Also, I still don’t buy the claim about the temperature. You said in the linked comment that putting a known-microstate cup of tea in contact with an unknown-microstate cup of tea wouldn’t really be thermal equilibrium because it would be “not using all the information at your disposal. And if you don’t use the information it’s as if you didn’t have it.”
If I know the exact state of a cup of tea, and am able to predict how that state will evolve in the future, the cup of tea has zero entropy.
Then suppose I take a glass of water that is Boltzmann-distributed. It has some spread over possible microstates—the bigger the spread, the higher entropy (And also temperature, for Boltzmann-distributed things).
Then you put the tea and the water in thermal contact. Now, for every possible microstate of the glass of water, the combined system evolves to a single final microstate (only one, because you know the exact state of the tea). The combined sytem is no longer Boltzmann in either subsytem, and has the same entropy as the original glass of water, just moved into different microstates.

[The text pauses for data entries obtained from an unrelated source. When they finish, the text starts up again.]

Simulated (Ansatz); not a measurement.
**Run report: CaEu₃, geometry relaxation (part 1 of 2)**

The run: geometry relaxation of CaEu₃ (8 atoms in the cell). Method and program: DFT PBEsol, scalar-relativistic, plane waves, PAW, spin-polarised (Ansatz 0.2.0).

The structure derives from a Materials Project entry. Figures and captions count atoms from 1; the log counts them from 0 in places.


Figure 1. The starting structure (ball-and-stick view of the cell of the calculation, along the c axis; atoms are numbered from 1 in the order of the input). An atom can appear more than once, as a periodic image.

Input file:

Note that it didn’t matter what the water’s temperature was—all that mattered was that the tea’s distribution had zero entropy. The fact that there has been no increase in entropy is the proof that all the information has been used. If the water had the same average energy as the tea, so that no macroscopic amount of energy was exchanged, then these thing would be in thermal equilibrium by your standards.
Then you put the tea and the water in thermal contact. Now, for every possible microstate of the glass of water, the combined system evolves to a single final microstate (only one, because you know the exact state of the tea).
After you put the glass of water in contact with the cup of tea, you will quickly become uncertain about the state of the tea. In order to still know the microstate, you need to be fed more information.
If you have a Boltzmann distribution, you still know all the microstates—you just have a probability distribution over them. Time evolution in contact with a zero-entropy object moves probability from one microstate to another in a predictable way, with neither compression nor spreading of the probability distribution.
Sure, this requires obscene amounts of processing power to keep track of, but not particularly more than it took to play Maxwell’s demon with a known cup of tea.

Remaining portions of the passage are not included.